Get past Tory crowing and Lib Dem nihilism, and the results were pretty bad for everybody at Newark
By elections are rare and exciting things, and between General Elections they and opinion polls are all we political geeks have. Little wonder therefore that we over analyse them to within an inch of their lives, trying to glisten some small morsel of insight into trends and voting patterns.
The consensus is that Newark was a small victory for the Tories, a bit of a let down for UKIP, disappointing for Labour and an outright disaster for the Lib Dems. However I maintain that everybody lost in Newark, even the Tories.
For the Lib Dems the figures speak for themselves. A governing party finishing sixth and losing its eighth deposit in a parliament is humiliating. At least Labour could hide behind the fact that Newark is never going to be a target seat, but this was exactly the sort of place the Lib Dems of five years ago would have fancied their chances at. Sixteen thousand majorities have been overcome before. Coming after the loss of hundreds of councillors and all but one of their MEPs, the scale of the trouncing and the lack of a real explanation or new strategy from Clegg has caused the inevitable leadership doubts. Unless something dramatic happens in the next twelve months, the Lib Dems reward for a taste of government will be a retreat to their south west strongholds.

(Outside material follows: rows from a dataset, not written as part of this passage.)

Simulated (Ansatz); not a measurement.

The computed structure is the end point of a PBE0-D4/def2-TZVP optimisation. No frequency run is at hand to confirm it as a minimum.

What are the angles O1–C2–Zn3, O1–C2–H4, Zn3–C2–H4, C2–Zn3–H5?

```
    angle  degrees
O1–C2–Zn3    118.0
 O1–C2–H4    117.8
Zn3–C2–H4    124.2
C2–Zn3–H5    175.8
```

As mentioned, Newark isn’t a Labour target seat. But the main opposition is falling into a nasty habit of finishing third whenever it’s tested outside of its urban north comfort zone. Labour does not control a county council south of Leeds and even its London redoubt of Tower Hamlets has slipped from its grasp. Labour will get back many voters who switched to the Lib Dems in 2010 but will lose more to UKIP who have astutely positioned themselves as the party of the white working class, a group Labour lazily assumed would be theirs forever. This probably won’t matter in the towns of northern England. UKIP aren’t big enough (yet) and the Tories and Lib Dems are a hollowed out husk of their former selves. But Labour will have a problem trying to be a national party when the south remains hostile terrain.
There are, in reality, two UKIPs. The UKIP leadership is surprisingly calm, nuanced and realistic about its abilities. Thus Roger Helmer was selected to stand in Newark; well known enough to show the flag, by knowing they weren’t going to come close to winning, not UKIP’s trump card of Nigel Farage. Indeed, Farage didn’t even visit Newark during the campaign. The Tory majority was halved and the UKIP vote share increased significantly. This is a good result in the real world of politics.
The other UKIP is that of its members. Enthusiastic amateurs and often new to politics, expectations are wildly optimistic and often bordering on fantastical. Criticism and scrutiny of their party is actually evidence of a LibLabCon media conspiracy, and the temptation of echo chamber debates lead many a member to assume that everybody thinks like they do and thus victory is assured simply by being on the ballot. For these members, Newark was a bit of a blow and it risks taking the steam out of UKIP momentum that shrugs off scandals and gaffes that politicos cream over but in reality have little impact on real voters.
UKIP spent a lot of resources on the European Elections and in that narrow sense it paid off. However the new members alone won’t fill the coffers enough to fight a general election campaign on anything like the scale the other three will.
The Tories had no excuse for not winning handsomely in Newark given the effort they put in. Ministers, material and members were shipped at a rate and scale that would have made a Soviet Logistics Corps envious. Yet their majority was halved and vote share dropped by nearly five percent. Yes, it’s a mid term election and yes it was just after coming third in the European Elections, but this is one of the Conservative Party’s safest seats, and was against ramshackle UKIP, a token effort by Weird Ed’s Labour, and Lib Dems that are just running down the clock till 2015. The General Election won’t be as forgiving and nor will it allow the Tory election machine to focus it’s efforts as much as it did in Newark.
The Tory Party is all but extinct in many northern towns, with branches and associations in parts of the country existing only on paper. Add in the UKIP wild card and Cameron needs to hope the economy keeps recovering and that Labour keep Ed Miliband at the fore, given his distinctly non Prime Ministerial look and feel among voters.